Thank you. Just...thanks.
I agree with the concept, but I do not like you referring to people as "drones" due to the negative connotation. Yes, in a practical sense, "drones" exist in a hive and might all seem to just be about accomplishing a certain practical task without needing to imagine or consider in a "higher plane"... but the entire hive would collapse without the drones' existence and efforts. EVERYONE serves a purpose that is valued and necessary. You might not have meant to suggest a negative connotation, but unfortunately in American culture, the negative connotation is nowadays the standard definition of drone.
I understand full well the importance of such people, and I meant no offense. I didn't mean "drones" in the sense that a lot of people are them, but in the sense that everyone has a little "drone" in them. Everyone is individual, yet also interconnected, and when you get right down to it (and take the body away), where one person ends and another begins becomes a very vague line. What are we, but a governing force over a collection of thoughts, memories, and ideas, many of which remain relatively similar, regardless of who they belong to. You see that chair, and I see that chair; it's the same sensation. It's what we as individuals
do with that sensation that counts.
Yeah, you gotta watch this. You distastefully come across as an elitist and rather inexperienced in life. At this stage of my existence, after getting to know lots of types of people, I don't really care if someone is a janitor, a secretary, a DOT worker, a scientist, a theologian, or a dog catcher: We ALL have worlds living within us, bright unique specifics worlds full of hopes and dreams, an entire mysterious array of worlds, and your attitude comes off as dismissive and short-sighted. Dreamers are valuable... but so is everyone else.

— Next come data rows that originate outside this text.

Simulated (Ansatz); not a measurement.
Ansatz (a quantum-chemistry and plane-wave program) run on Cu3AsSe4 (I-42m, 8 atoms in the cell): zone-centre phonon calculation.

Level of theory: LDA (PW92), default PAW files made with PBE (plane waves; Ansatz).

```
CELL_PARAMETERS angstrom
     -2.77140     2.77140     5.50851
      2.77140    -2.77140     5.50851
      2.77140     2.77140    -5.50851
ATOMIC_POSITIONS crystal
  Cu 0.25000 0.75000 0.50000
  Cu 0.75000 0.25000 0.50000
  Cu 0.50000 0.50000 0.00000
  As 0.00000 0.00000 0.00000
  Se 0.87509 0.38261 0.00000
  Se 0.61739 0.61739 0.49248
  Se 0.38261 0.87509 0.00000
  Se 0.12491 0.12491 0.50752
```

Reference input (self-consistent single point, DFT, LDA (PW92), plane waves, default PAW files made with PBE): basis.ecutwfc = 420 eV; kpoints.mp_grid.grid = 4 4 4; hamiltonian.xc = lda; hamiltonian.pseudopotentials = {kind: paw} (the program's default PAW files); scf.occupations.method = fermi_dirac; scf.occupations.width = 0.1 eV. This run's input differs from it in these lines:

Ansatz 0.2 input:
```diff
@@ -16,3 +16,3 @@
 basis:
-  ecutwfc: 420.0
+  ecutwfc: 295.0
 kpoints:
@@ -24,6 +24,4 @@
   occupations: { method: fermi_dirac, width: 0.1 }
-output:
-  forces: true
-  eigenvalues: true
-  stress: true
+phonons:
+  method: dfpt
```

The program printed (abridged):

As much as I appreciate you protecting the masses, that is not at all what I said, or meant to say. I'm not insulting people, or looking down on them, or dismissing them as inferior, or anything even remotely like that; I am simply describing how things work, from a purely objective standpoint, in an imagined reality by using my own as reference. I apologize again for giving that impression.
Free will is an assumption.
No one is completely free.
You are currently caught in webs of thinking just from the culture, time period, physical body, family, ethnic background, and economic group you have been raised in, among other things.
You might feel like you have the power of choice, but all the choices that you have have already been handed to you and you're not aware of choices outside of them.
An argument I've heard before, and one I don't believe, though I can respect that you do.
No, I missed your large leap from the prior paragraph to this one.
Yeah, I kinda put that in for dramatic effect...
*sheepish grin*
Though now that I look back on it, there isn't really a leap to make, because the connections (between the paragraphs) necessary for such a leap aren't there. I tried to explain it in the next part of the second paragraph.
On the other hand, this rather ties in to the previous bit. We, as members of this mess of creation called the world, are all a part of God's mind. However, my point is, if we're all sentient, are we all, in some way, "God", in the same sense that the more sentient characters in my paracosm (imagined world; I just learned that word) are me, recognized and named as aspects of myself?
It is difficult to explain; like the Holy Trinity, actually, but if this is true, then, and I mean this in the humblest possible sense,
we decide what
God thinks, and
God decides what
we think, and those distinctions are too close together to remain separate.
Is there a discernible rational answer to that? Or is it just the stuff of speculation?
How should I know?
It sounds more the realm of philosophy, religion, and creativity.
Which is why I chose Philosophy and Spirituality.
Yes, it somehow became a discussion of a particular sect of Christian doctrine.
Yes, I suppose it did.
Yeah, that was the standard Christian boilerplate there.
(How's it feel to be the spawn of Satan?)
Tiring. The way I see it, Jesus himself was a radical at the time, full to the brim with new ideas that contradicted what many people thought. I ask myself sometimes whether, if he came back now, anyone would recognize him.